In another thread a few items were discussed that FoMoCo minutes address. Instead of placing this "stuff" at the bottom of what has become a long thread, following are "snippets" from board minutes. All items are copied from The Henry Ford, Benson Library Accession 512, Box 4, Folder 1903-1911.
I call this page the "Oh s - - t" page (I guess "shoot" should have one more letter ). Evidently upon learning that A.Y. Malcomson started a new company, the Ford Board of Directors called a meeting and passed the following resolution:
My belief is, from this point forward, although A.Y. Malcomson was still one of the two largest shareholders in FMC (both he and Henry Ford owned 150 shares), he (Malcomson) had no effective voice in the company. This is three and one half months prior to the first documented Model K sale, mid April 1906.
Next, a page from the January 9th, 1906 minutes where the board agrees to purchase 10,000 Model N chassis and 1,000 Model K chassis.
(NOTE: THIS IS AN IMPORTANT DATE. THIS IS THE FIRST BOARD ACTION ORDERING MODEL K AND N CHASSIS. A.Y. MALCOMSON HAS LEFT TO FORM HIS OWN COMPANY WHEN THE BOARD, WITH HENRY FORD HOLDING THE MOST SHARES BY FAR, ORDERS THE MODEL K CHASSIS)

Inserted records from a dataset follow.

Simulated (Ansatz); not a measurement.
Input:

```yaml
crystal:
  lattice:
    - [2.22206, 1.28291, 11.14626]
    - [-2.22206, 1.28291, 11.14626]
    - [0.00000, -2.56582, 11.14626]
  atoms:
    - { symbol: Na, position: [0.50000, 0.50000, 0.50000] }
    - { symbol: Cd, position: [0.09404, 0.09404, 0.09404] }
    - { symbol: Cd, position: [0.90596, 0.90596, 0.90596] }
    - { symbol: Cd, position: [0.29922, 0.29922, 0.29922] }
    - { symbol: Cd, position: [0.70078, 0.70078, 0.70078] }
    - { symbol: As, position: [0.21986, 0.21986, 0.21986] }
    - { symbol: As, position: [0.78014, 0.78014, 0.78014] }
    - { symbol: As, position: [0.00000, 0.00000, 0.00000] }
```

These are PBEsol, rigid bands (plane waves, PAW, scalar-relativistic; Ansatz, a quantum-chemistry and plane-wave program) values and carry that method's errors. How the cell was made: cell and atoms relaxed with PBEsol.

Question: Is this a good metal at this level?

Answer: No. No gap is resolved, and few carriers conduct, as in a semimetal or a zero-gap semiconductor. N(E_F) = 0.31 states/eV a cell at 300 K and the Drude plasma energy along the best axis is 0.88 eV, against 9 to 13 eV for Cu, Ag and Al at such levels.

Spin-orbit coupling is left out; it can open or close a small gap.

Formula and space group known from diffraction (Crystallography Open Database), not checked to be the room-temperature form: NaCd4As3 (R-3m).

The cost of each respectively, N - $207 each, K - $437 each. This along with the fact K number 952 is still in existence give us a figure of somewhere between 952 and 1000 Model Ks were produced:
Interestingly the Model N chassis specifies "without cooler" (radiator) while the K chassis does not specify. Chassis in both cases includes motor.
The following page, dated May 16, 1905, details concern about sales problems with "2 cylinder" cars. The board takes action reducing the cost to dealers. This is midway through Model B production, and there doesn't appear to be any issue with "B" sales (my take):
This portion of an April 1904 board meeting page indicates the estimated cost of the Model B at $900. The board agrees to place a list price of $2000 on the car (a good example of the potential profits Ford expected from it's cars):
The board minutes have provided a wealth of information about he inner workings at Ford Motor Company. From the first sale forward, except for a few instances such as above where the two cylinder cars prices were revised downward, all models appear to have been hugely successful. Another insight (that would require another lengthy post) are the numerous 100% dividends FMC issued shareholders.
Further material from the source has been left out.